Published online by Cambridge University Press: 05 June 2012
Between 1980 and 2005 the absolute number of citizens of Latino origin in the United States nearly tripled from about 11 million to nearly 30 million. About 81% of this increase was because of births in the United States, and 19% was because of naturalization among the foreign-born. Yet, despite this increase in the actual number of citizens, the surge in migration to the United States from Latin America and the Caribbean after 1980 resulted in a declining percentage of all Latinos who were citizens from 80% in 1980 to 71% in 2005. This immigration resulted in a more than fourfold increase in the absolute number of Latinos who were not citizens of the United States from nearly 3 million in 1980 to over 12 million in 2005. If we consider the total citizen population of the United States, in 1980, about 5% were Latinos; by 2005 this percentage had increased to 11%.
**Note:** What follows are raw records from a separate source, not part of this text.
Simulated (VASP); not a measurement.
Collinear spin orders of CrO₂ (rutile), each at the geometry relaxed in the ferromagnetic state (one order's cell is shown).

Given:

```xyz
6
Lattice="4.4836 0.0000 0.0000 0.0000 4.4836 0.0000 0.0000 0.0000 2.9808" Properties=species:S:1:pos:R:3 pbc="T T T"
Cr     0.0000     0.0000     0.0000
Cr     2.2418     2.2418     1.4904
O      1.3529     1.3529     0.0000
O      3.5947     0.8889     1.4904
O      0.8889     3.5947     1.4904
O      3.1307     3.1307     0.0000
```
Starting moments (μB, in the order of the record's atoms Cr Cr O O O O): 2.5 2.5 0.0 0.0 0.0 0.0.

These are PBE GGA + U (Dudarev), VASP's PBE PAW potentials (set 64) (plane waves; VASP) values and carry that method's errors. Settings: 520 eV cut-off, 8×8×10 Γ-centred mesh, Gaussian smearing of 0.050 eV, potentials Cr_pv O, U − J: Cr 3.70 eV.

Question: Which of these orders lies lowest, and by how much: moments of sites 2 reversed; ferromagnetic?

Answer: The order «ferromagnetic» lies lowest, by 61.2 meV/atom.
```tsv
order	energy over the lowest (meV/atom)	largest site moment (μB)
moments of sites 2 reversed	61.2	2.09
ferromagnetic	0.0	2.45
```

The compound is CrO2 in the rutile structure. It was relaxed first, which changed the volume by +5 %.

The anti-immigrant sentiment, which has swept through the United States from the mid-1990s, exemplified by the passing of Proposition 187 in California in November 1994, led to a fairly significant increase in the yearly rate of naturalization among Latinos during the 1990s. There were over 1.2 million foreign-born naturalized Latino citizens in 1980 and over 4.7 million in 2005. Latino foreign-born residents who achieved citizenship through naturalization increased at about 5% annually during the 1980s, and this rate surged to 7% yearly between 1990 and 2000. However, between 2000 and 2005 the annual rate of naturalization increase among foreign-born Latinos fell to about 4% each year.